A Stormy Life under Modernism
Leo’s hopes took 16 more years to materialize under his successor, Pope Pius X, and this was a fiery period of conflict in the Catholic Church over the question of Modernism, in which the traditionalists saw the impact of historical-critical methods as destroying the supernatural foundations of faith in an inerrant Bible. The most radical rejection of modern learning culminated in 1907 with two decrees of Pius X that forbade
Seminaries and Catholic-affiliated universities and schools from any association with such historical-critical methodologies. Oaths were forced on priests and professors to reject modernism as the Pope had defined it; professors were let go, and a general stagnation in theology began that lasted well into the 1940’s. Even respected and famed Catholic linguists and biblical scholars were put under suspicion and could never write fully freely as scholars again. In a recent article, William Portier of Dayton University has completed a study of the devastating effects of Modernist condemnations on a newly blooming fraternity of American theologians and Biblicists [Divided Friends: Portraits of the Roman Catholic Modern Crisis in the United States; forthcoming]. Four leading young Catholic priest-thinkers were all silenced and forced out of their fields of scholarship. Two left the Catholic Church in anger, and two went into quiet conformity. But Catholic theological reflection on the public level in America was thoroughly flattened.
Fr. Gilbert brings out well the conflicts between conservatives who wanted the biblical Institute to be founded to hold the line on the tradition, and those who saw the opportunities for a Catholic scholarship that could cooperate with or challenge the best of the secular and Protestant worlds. Ironically, the most influential founder of the Biblical Institute, Leopold Fonck, SJ, leaned to the traditionalist camp, but never lost sight of the aim of quality and professionalism that a school would have to maintain. While the Pope gave rein to the Pontifical Biblical Commission as the official voice for Catholic biblical scholarship, and it issued ever more draconian statements insisting on literal readings of texts, the Biblical Institute came into being, with a top-grade faculty in areas of linguistics, ancient texts and exegesis and set about their business of building the best biblical center in the world. Fr. Fonck and the Vatican did understand the Institute as a bulwark against modernism, but fortunately, it stayed clear of the major battles like those that embroiled Fr .LaGrange, O.P., of the Ecole Biblique. Remarkably, as the history and documents show, it barely acknowledged in its program the fears and concerns of the anti-modernists. But behind the scenes, the correspondence between curia officials and the Jesuits who were to staff this new Institute show how lively was the Byzantine courtly dance of politics within the Vatican. Perhaps it is a tribute to the intellectual tradition of the Catholic Church that in the end, scholarship was worth establishing officially even when suspected of opposition to current church thinking.

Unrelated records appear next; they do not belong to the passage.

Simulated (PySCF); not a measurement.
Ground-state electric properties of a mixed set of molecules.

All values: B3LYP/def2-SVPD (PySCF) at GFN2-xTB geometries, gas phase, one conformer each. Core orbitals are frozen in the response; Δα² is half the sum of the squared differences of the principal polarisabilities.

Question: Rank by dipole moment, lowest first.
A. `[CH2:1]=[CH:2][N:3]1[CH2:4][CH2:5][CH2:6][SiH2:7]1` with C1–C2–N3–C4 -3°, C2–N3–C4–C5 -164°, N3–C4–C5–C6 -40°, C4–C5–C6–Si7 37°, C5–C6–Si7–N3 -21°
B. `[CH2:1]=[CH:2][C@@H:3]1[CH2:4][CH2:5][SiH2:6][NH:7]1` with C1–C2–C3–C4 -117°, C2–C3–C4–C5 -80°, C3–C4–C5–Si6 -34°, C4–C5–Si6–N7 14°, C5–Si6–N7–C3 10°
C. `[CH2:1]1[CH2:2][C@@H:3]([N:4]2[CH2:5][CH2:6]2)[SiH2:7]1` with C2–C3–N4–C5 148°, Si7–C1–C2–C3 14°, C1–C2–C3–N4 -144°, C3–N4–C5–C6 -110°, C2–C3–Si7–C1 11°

The Institute limped along in World War I as might be expected, but afterwards, still blocked throughout the 1920’s and 1930’s from doing much modern exegesis in dialogue with other non-Catholic biblical colleagues, it concentrated on research and study of ancient languages. A second full faculty in Oriental languages was established, and through scholars such as Anton Deimal, great strides were made in understanding Sumerian, for example. Paul Joüon’s remarkable Grammar of Biblical Hebrew has been a lifelong companion because it really does recognize the historical nature of biblical Hebrew usage. Work on the Latin Vulgate, examination of Greek papyri, and production of linguistic resources flourished. This twenty years saw the final victory of the Institute as an independent academic center when it got the right to confer doctorates in 1928, and the Pontifical Biblical Commission finally took a back seat and the constant flow of anti-modern criticism ceased. In 1927, the Institute opened a Jerusalem campus, which has widened the areas of research to archaeology and geography and more opportunities for cooperation with other institutions in the Holy Land, a development which was limited then, but would blossom in the 1980’s and 1990’s, with cooperative arrangements with the Hebrew University of Jerusalem, the Ecole Biblique, the premier Dominican School of Biblical Studies, and the Catholic Biblical Association of America.
Coming of Age
The heavy shadow of the anti-modernist movement was gradually lifted under Pope Pius XI, who personally encouraged greater scholarly openness throughout his papacy in the 1920’s and 1930’s. His attitude climaxed in the encyclical letter of his friend and successor, Pope Pius XII in 1943, Divino Afflante Spiritu, which called Catholic biblical scholars to a deeper and more historical critical biblical studies. Free to do modern exegesis as well as language proficiency, a new generation of graduates began to change the whole educational process at the graduate level throughout Catholic seminaries and universities in Europe and America, and gradually after the Second Vatican Council, to the rest of the world. Even the Vatican Council was still a battleground in which traditionalists tried to prevent such developments. Many older Catholic scholars remember the efforts of Cardinal Ottaviani of the Holy Office to dismiss professors Max Zerwick and Stanislaus Lyonnet, two distinguished New Testament scholars, on trumped up charges of rejecting the original historical bases to New Testament accounts. With the appointment of Agustin Bea to Cardinal and a peritus at the Council, did the new critical approach find its way into the very fabric of the Council documents once for all. Especially Pope Paul VI supported the new biblical approach and blocked all attempts to undo the new gains.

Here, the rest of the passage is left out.